The case is stated in the opinion.
MR. JUSTICE GRAY delivered the opinion of the Court.
This was an action brought in May, 1887, on a bond dated January 31, 1884, given to the United States by the defendant Witten as principal, and the other defendants as sureties, in the sum of $261.90, with condition that the principal should pay, or cause to be paid, to the collector of internal revenue for the Fourth Collection District of Virginia, the amount of taxes due and owing on certain distilled spirits (described),
"which were deposited during the month ended January 31, 1884, and entered for deposit in the distillery warehouse No. 3, of A. S. Witten at Plumb Creek, in the Fourth Collection District of Virginia on the 31st of January, 1884, before such spirits shall be removed from such warehouse, and within three years from the date of such entry."
One breach alleged in the declaration, and denied in the plea, was that at the date of the bond, Witten had on deposit in his distillery warehouse ninety-three gallons of distilled spirits in two barrels, deposited January 30, 1884, and had failed to pay within three years from the date of entry the taxes due thereon.
At the trial, the deposit of the spirits in the warehouse and the nonpayment of the tax were admitted. The defendants offered evidence tending to show that the locks placed on the doors of the warehouse by the revenue officers were at times not such as required by law, and at other times were insufficient and insecure, and the warehouse itself was not a secure building, and that during such times the warehouse was broken open and the spirits stolen.
The district attorney requested the court to instruct the jury that if these facts were proved, yet the United States were entitled to recover the amount of the taxes on these spirits. But the court refused so to instruct the jury, and instructed them that the United States were entitled to recover that amount
"unless the jury shall believe from the evidence that, through the negligence and default of the officers of the government, the defendant lost a portion of the whisky deposited in the bonded warehouse; then as to the number of gallons so lost by the default or negligence of the agents of the government, the defendants are entitled to a reduction of the government's demand at the rate of ninety cents on the gallon."
The jury returned a verdict for the defendants, and the United States excepted to the refusal to instruct and to the instruction given, and sued out this writ of error.

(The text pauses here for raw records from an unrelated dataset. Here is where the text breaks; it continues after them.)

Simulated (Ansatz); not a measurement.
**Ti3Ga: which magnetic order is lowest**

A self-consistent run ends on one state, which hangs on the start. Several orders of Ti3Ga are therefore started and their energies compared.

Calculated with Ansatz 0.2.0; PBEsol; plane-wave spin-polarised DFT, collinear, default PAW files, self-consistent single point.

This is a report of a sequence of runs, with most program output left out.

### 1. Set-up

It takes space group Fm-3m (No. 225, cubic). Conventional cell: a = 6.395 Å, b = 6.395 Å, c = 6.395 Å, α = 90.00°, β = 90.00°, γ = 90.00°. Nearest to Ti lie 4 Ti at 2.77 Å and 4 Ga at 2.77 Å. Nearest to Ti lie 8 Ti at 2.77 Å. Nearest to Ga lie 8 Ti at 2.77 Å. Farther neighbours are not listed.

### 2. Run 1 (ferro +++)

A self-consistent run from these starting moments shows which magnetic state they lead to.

By section 3271 of the Revised Statutes, it is enacted that every distiller shall provide at his own expense a warehouse, to be situated upon and to constitute a part of his distillery premises, and to be used only for the storage of distilled spirits of his own manufacture until the tax thereon shall be paid, and not to open into the distillery or into any other building, and such warehouse, when approved by the Commissioner of Internal Revenue, on report of the collector, is declared to be a bonded warehouse of the United States, and is to be under the direction and control of the collector of the district, and in charge of an internal revenue storekeeper. By section 3274, "every distillery warehouse shall be in the joint custody of the storekeeper and the proprietor thereof," and shall be securely locked, and shall be opened only in the presence of the storekeeper. And by section 3275, no fence or wall more
than five feet high shall be built around the premises of any distillery, and every distiller shall furnish to the collector of the district as many keys of the gates and doors of the warehouse as the collector may require for any revenue officers authorized to inspect the premises, and the distillery shall be kept always accessible to any officer or other person having such a key.
By section 3293 of the Revised Statutes, as amended by the joint resolution of March 28, 1878, No. 16, and by the Act of March 1, 1879, c. 125, § 5, the distiller or owner of all spirits removed to the distillery warehouse is required to enter them for deposit in the warehouse, and at the time of making the entry, to give bond, with sureties satisfactory to the collector of the district,
"conditioned that the principal named in said bond shall pay the tax on the spirits as specified in the entry, or cause the same to be paid, before removal from said distillery warehouse, and within three years from the date of said entry."
20 Stat. 249, 336.
The bond sued on is in that form. By the failure of the defendants to pay the taxes on the part of the spirits within three years from the date of their entry for deposit, the condition of the bond was forfeited. The stealing of those spirits from the warehouse by reason of the omission of the revenue officers to provide sufficient locks on the doors affords no defense either to the principal or to the sureties on the bond. Under the requirements of the internal revenue laws, the warehouse was provided by the owner of the distillery at his own expense and on his premises, and although declared to be a bonded warehouse of the United States and required to be under the direction and control of the collector of the district and in charge of a government storekeeper, was in the joint custody of the storekeeper and the owner. The deposit of the spirits in the warehouse was solely for the benefit of the distiller, and to enable him to give bond for the payment of the tax on the spirits instead of paying the tax at once. The government assumed no responsibility to him for their safekeeping. If he was not satisfied with the security of the warehouse, he had only to take any measure, consistent with the access and
supervision of the revenue officers, to make it more secure, or else to pay the tax and remove the spirits. The only duty which the revenue officers owed in regard to the security of the warehouse and the safekeeping of the spirits therein was to the government, and not to the defendants, and any negligence of those officers gave the defendants no rights against the government, and afforded them no excuse for not performing their obligation according to its terms. This is too well settled by previous decisions of this Court to require more extended discussion. Hart v. United States, 95 U. S. 316, and cases cited; Minturp v. United States, 106 U. S. 437.
The jury in this case having been instructed otherwise, the judgment must be
Reversed, and the case remanded with directions to set aside the verdict, and to order a new trial.
In No. 152, a similar case between the same parties, a like judgment was entered.